Some people claim that dynamic languages are too difficult to manage without using powerful IDEs. One theory is that a lack of static typing means that static analysis is insufficient to write and to manage great gobs of code.
I look at the problem differently. I don't want to manage great gobs of code. I want to use small, sharp, flexible, well-designed tools that I can fit together in a coherent form.
I wrote about recursion and tail call elimination in the Modern Perl book yesterday. As I was doing so, I realized that I should at least look at Yuval Kogman's new Sub::Call::Tail and Sub::Call::Recur.
Granted, I do have root privileges on my local machine (though with local::lib that doesn't matter anymore) and I have the suitable development tools installed (gcc, make, the Perl headers, system headers), and I have my CPAN client installed -- but installing these distributions to test was almost trivial:
$ cpan Sub::Call::Tail
In less than the time it took to read the documentation on search.cpan.org, the CPAN client prompted me for a sudo
password. I changed three lines in my example code and ran the tests and everything passed.
You read that right. It took fewer than five minutes from deciding to install a language extension to using that extension productively. Yes, my example was small, but my confidence in the code and the ecosystem is high because CPAN has been a fundamental part of the professional, modern Perl experience for over a decade.
I don't have to care about installation paths or mirror selection. I don't have to care about having the right dependencies. I don't have to care about losing out on the latest version or wondering if the code works right on my machine. The tools are great.
(Caveat: sometimes I do have to worry about those things, but those are the exceptions which demonstrate how amazing it is that a system begun 14 years ago with tens of thousands of modules written by thousands of authors works together so well.)

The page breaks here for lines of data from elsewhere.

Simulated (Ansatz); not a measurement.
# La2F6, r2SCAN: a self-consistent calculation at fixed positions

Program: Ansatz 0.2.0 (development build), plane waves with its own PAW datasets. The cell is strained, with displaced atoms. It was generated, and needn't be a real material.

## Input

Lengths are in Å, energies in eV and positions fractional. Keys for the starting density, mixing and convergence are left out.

Part of this is a testament to the Unix philosophy. Sub::Call::Tail does one thing and does it well. There's almost no interface. There's little to learn. It's a very simple language extension that, if it behaves properly, should only make your code clearer and somewhat more efficient (if you even need to measure it).
Part of this is that Yuval is a good, careful coder with good design sense. See also the first point.
Part of this is also that I have more than a decade of practical experience with Perl 5, so I know that I can trust Yuval and I know how to wrangle CPAN to do what I want. Then again, the CPAN ecosystem has improved so much even in the past three years that that ease doesn't come only from practical experience.
Could an IDE replicate the CPAN experience? I suppose there could be a graphical IDE to browse and install CPAN distributions in the same way that some people find Synaptic easier to use than aptitude. I'd like to see such a thing, personally -- but make no mistake, that's just an interface over what makes CPAN work: the CPAN distribution system, CPAN metadata, CPAN Testers, CPANTS, community standards, and the realization among effective Perl programmers that programming modern Perl effectively means making the most of what's available on the CPAN.
My productivity doesn't depend on an IDE writing code for me or performing automatic refactorings. (I have no problem with the latter.) My productivity depends on reusing great code, most of it code I didn't have to write. If you overlook the CPAN tools because they don't come with a splash screen or a point and drag installer, you're overlooking one of the most powerful benefits of modern Perl.